What thieves are doing with license plates from stolen cars could get you pulled over

SOLANO COUNTY, California -- A new trend is resulting in innocent drivers being mistaken for car thieves.

Over the weekend, sheriff's officials in Solano County, California pulled over what they thought was a woman driving a stolen vehicle.

"The plate came back to a stolen Honda Civic. Waited for additional units. Performed a high-risk stop of the car," Solano County Sheriff's Deputy Christine Castillo said.

As it turned out, the car wasn’t stolen.

The license plate, however, was.

Officials learned someone had taken the plate off of her car and replaced it with one from a stolen car.

"If they had guns pointing at me, or came up aggressively, it would scare me so bad because I am not a criminal," Wanda Barkherst said.

Officials say this is the latest trend among car thieves. Solano County Sheriff's officials say it is something they are seeing more of -- and they are warning residents to be alert.

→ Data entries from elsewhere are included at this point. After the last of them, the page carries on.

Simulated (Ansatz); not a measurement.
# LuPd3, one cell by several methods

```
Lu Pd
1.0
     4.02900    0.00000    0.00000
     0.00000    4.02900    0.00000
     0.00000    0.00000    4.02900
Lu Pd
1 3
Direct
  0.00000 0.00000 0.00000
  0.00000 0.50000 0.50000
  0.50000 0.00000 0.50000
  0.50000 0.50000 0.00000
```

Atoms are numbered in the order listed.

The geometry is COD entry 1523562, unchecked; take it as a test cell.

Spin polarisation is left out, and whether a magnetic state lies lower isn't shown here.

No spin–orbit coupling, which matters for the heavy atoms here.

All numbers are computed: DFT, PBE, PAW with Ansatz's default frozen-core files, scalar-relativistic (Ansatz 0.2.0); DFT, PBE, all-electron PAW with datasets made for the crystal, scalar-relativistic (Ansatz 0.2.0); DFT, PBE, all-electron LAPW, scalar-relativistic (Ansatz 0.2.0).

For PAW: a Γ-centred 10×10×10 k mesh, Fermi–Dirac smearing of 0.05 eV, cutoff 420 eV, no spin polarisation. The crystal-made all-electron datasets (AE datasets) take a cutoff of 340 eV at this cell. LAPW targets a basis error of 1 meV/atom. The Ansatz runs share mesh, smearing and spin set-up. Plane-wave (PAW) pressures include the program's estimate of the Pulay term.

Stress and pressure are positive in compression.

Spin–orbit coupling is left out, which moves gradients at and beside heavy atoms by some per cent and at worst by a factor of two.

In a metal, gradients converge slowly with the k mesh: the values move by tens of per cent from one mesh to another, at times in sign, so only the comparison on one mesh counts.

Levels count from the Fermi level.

"It happens a few times a month for us. And those are just the ones we are able to contact and catch," Castillo added.

The switching of license plates buys a suspect more time behind the wheel of a stolen car.

So would car owners typically know if their plates were stolen?

"Truthfully, families have three, four cars. I don't think people would necessarily memorize all of their license plates," Alan Johnson said.

Officers suggest making it harder for a thief to steal a license plate in the first place, by securing it with all four screws.

It's also helpful if drivers try to remember their license plate number. If that's difficult -- maybe snap a photo of it.